With 41 historic alleyways packed into 22 square blocks, Chinatown is rich in old stories and new discoveries - if you know where to look. At first you'll be dazzled by the obvious eyecatchers: phone booths with pagoda roofs lining Grant St, and apothecary shops with walls of wooden drawers along Stockton. But it's not until you walk the alleyways that you scratch the surface and discover the city-within-a-city known for 150 years in Cantonese as Gum San or 'Gold Mountain.' These are the narrow streets where San Francisco grew up too fast, surviving booms, busts, bigotry, drug addiction and trials by fire to reach a wise old age.

You'll notice that these alleyways aren't exactly paved with gold, as once advertised in Chinese labor-recruitment posters - but from the start of the Gold Rush, cooks, launderers, barbers, porters, tailors and laborers found steady work here. Many of these trades are still practiced here on Waverly Pl and Spofford Alley, where neighborhood associations, social clubs and temples share storefronts with mom-and-pop businesses.

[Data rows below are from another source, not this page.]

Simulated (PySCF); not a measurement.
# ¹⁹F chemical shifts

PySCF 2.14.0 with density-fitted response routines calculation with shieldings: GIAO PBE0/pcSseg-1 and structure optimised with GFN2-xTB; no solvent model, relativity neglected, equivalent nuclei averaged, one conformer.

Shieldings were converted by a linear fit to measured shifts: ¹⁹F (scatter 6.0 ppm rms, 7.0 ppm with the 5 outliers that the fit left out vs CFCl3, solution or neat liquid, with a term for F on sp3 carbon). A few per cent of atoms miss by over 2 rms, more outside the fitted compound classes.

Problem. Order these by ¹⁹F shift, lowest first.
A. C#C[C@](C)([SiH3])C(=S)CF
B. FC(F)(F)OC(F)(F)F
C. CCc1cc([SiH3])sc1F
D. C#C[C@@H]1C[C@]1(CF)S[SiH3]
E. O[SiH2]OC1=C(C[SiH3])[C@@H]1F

Head to Ross Alley, and wherever you see flowerpots being watered and laundry airing in open windows, stop and listen: whistling tea kettles, radio news reports in Cantonese, kids being called to dinner for the third time. Hard to believe that this is where bootlegging and gambling operations once flourished, and unescorted women lost their reputations. In the 1870s, with the price of gold in decline, a corrupt police force, and anti-Chinese laws restricting legitimate employment, immigration and housing, Chinese San Franciscans found themselves confined to cramped quarters where vice thrived. Sailors stumbled up from the port to Commercial St brothels for 25-cent recreation, and society swells headed downhill to gamble on Ross St and smoke opium in discreet Duncombe Alley.

Then came the 1906 fire, and the city's demand that Chinatown refugees relocate to Hunter's Point. But while the altars were still smoldering ruins, worship services were held in Waverly Pl and Chinatown residents got organized. They stood their ground, rebuilt their homes, and reinvented Grant and Stockton as the distinctive Chinatown deco shopping and dining streets you see today - and in the alleyways, the dream of Gold Mountain has been kept alive.

5. See the gate to the west at its best

Leftists pretty much run SF, but fierce right-wing and left-wing debates rage over the best bridge viewpoint. On the bridge's left are Seacliff mansion owners with multimillion-dollar vested interests in believing their view is best, plus nudists on Baker Beach convinced that the only way to appreciate the bridge in all its glory is to see it in theirs. To the right are Crissy Field fitness freaks with Ironman jogging strollers who brake for beauty, and cinema buff s who believe Hitchcock got it right: seen from below at Fort Point, the bridge induces a thrilling case of Vertigo.

No matter how you look at it or obsessively photograph it, the 1937 engineering marvel never fails to make a scene. Sunny days make you wish for afternoon fog, which spills over the towers like dry ice at a Kiss concert, to the tune of foghorn blasts.

6. Frolic among Bison, Bonsai and pagan altars

Smack in the middle of this fair city and any San Franciscan's affections lies a 48-block stretch of greenery and imagination. At one end the drum circle of Hippie Hill provides an off beat soundtrack to the sweater-clad exertions of the Lawn Bowling Club; at the other, bison stampede through their paddock toward seaside windmills like shaggy Don Quixotes. Wiccan offerings are made on the marble remains of a Spanish monastery behind the baseball diamond, and curiosity-seekers follow cracks in the pavement made by sculptor Andy Goldsworthy into the MH de Young Museum.

Meanwhile, overstimulated travelers enjoy a moment of Zen in the Japanese Tea Garden.

San Francisco's most forward-thinking feature is one of its oldest, a testament to the positive influence of local environmentalists like John McClaren and John Muir as early as 1870. The park has changed a bit since the 19th century - the wacky Eskimo village is gone, and the Conservatory of Flowers has been retrofitted - but thousands of visitors still enjoy the live music, outdoor festivals and constant blooming of San Francisco's green wonder.

7. Get artistically inclined

Blame it on the rolling fog and the happening arts scene: not only is it perfectly fine to have your head in the clouds in San Francisco, it's actively encouraged. The Yerba Buena Arts District was a sensibly drab, business-minded area until the SFMOMA, Yerba Buena Center for the Arts and the Cartoon Art Museum moved in. There went the neighborhood, daydreaming of Matthew Barney films, musing about Mexican street graphics and doodling political comics on company time.

While attendance at Sony's flagship consumer-tainment Metreon complex flagged, independent-minded nonprofit arts organizations flourished: the Museum of African Diaspora, established a landmark presence, and SFCamerawork and the Museum of Craft & Folk Art relocated to new digs here.

Now any foggy day finds active thinkers adrift in the upper galleries of Yerba Buena Arts District, lost in thought, and found in inspiration.